Interview: The Camino Side Project carves globetrotting new album, ‘Of Movement & Music’
The alt-rocker travels the world for his new record and talks life-changing revelations.
Somewhere down deep, we all have a thirst for the wild. It’s an instinctual, perhaps even lustful, inclination for the unknown, but it is safeguarded behind walls of tradition and mundane conventions. When we dare to deconstruct such rigidly unfortunate circumstances, it’s like unwinding a spool of thread that acts as a makeshift dream catcher, subsequently netting other tent pole dreams. Alt-rock craftsman Paul Farran is such a revolutionary, if only for the sake of sanity in his humanity. But his new record, aptly titled Of Movement & Music, dismantles the system and penetrates the outer layer of noise. It’s 12 songs of connective tissue that loosely works as a snapshot of the world in this moment.
Having traveled the globe, weaving in and out of various countries, peoples and cultures, Farran, known as The Camino Side Project for this particular release, found a much greater purpose in his life. The music is a living and breathing entity, as demonstrably illustrated with such genre-defying standouts as “Jam in the Bus Lane,” the coolly-lit “A Taste for Change” and “Human Faces,” a Middle Eastern-adorned rip-chord session. Farran flies full-face into stormy weather and emerges far more enlightened than he could have anticipated. “My wife and I packed up and sold most of our belongings after six years in Zimbabwe working on international development issues with the United Nations. I had taken a few months off prior to that to plan the journey, plan our phase out from Zimbabwe and to hang out with the kids,” Farran tells B-Sides & Badlands about the album, which only found an existence in Farran’s fearlessness and proclivity for unruly adventure.
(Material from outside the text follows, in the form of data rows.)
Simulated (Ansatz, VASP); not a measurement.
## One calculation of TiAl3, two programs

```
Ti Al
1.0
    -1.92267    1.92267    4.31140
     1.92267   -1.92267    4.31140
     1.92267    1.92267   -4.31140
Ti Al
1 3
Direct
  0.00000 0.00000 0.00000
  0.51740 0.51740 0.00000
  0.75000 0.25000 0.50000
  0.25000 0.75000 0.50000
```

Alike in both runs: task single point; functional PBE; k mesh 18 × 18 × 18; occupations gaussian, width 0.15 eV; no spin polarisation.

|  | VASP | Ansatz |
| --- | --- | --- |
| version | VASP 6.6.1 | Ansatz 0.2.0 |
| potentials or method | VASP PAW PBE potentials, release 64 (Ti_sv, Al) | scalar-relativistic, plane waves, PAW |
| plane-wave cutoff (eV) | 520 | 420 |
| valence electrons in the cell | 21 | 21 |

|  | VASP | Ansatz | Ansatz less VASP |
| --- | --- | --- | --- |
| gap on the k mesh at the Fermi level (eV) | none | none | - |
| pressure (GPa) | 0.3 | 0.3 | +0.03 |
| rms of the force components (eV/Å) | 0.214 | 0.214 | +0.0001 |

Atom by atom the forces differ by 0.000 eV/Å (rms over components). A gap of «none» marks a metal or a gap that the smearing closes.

“We flew from Zimbabwe to Dubai to visit friends living there and then onwards to Bali, where our journey really started,” he continues, further describing his transformation as a side-lined observer to an active, unchained participant. “We felt, at that moment in our lives, that we needed to take a step back, detach ourselves from our comfort, throw ourselves into the wild and seriously bond as a family.”
From start to finish, the album is stacked in the order of the exact “itinerary of our trip,” he says. “If you look at the album art, you will see which country each song is connected to. While musically, for the most part, the songs are not inspired by the music of those countries, the songs are very much about the ‘feel’ and the inspirations we had in those places. You will see that track one is on Zimbabwe and track 11 is on Egypt (our last stop). The [last] track is an extra outro that is derived from track four (Singapore).”
Beneath the swelling guitar chords and frantically glued percussion, there lies Farran’s heart and soul. Through such a behemoth undertaking, risking everything and sacrificing parts of himself in each uncertain moment, Of Movement & Music uncovers the truth of music’s healing power. And in exposing himself for the sake of art and intimacy, Farran manages to allow the listener to soldier the pathways, too, and shed a former life in considerable ways. “This project has completely changed me. I had been out of the music scene since 2005, when I lived in Montreal and played in an alternative rock band. This half year journey gave me unintended clarity and space to create.,” he says. “When we got to Singapore (our second stop), I bought a travel size guitar, and a few weeks later had composed a few tracks, after which I decided to hit a studio when we got to Thailand.”
More importantly, the record “fundamentally altered my priorities and the ‘musts’ of my life,” he says, citing that a follow-up is already in the works. “I have learned an incredible amount, from composing to leading the recording process from beginning to end to working with amazing people and bearing witness to how dramatically different the ‘music scene’ is today.”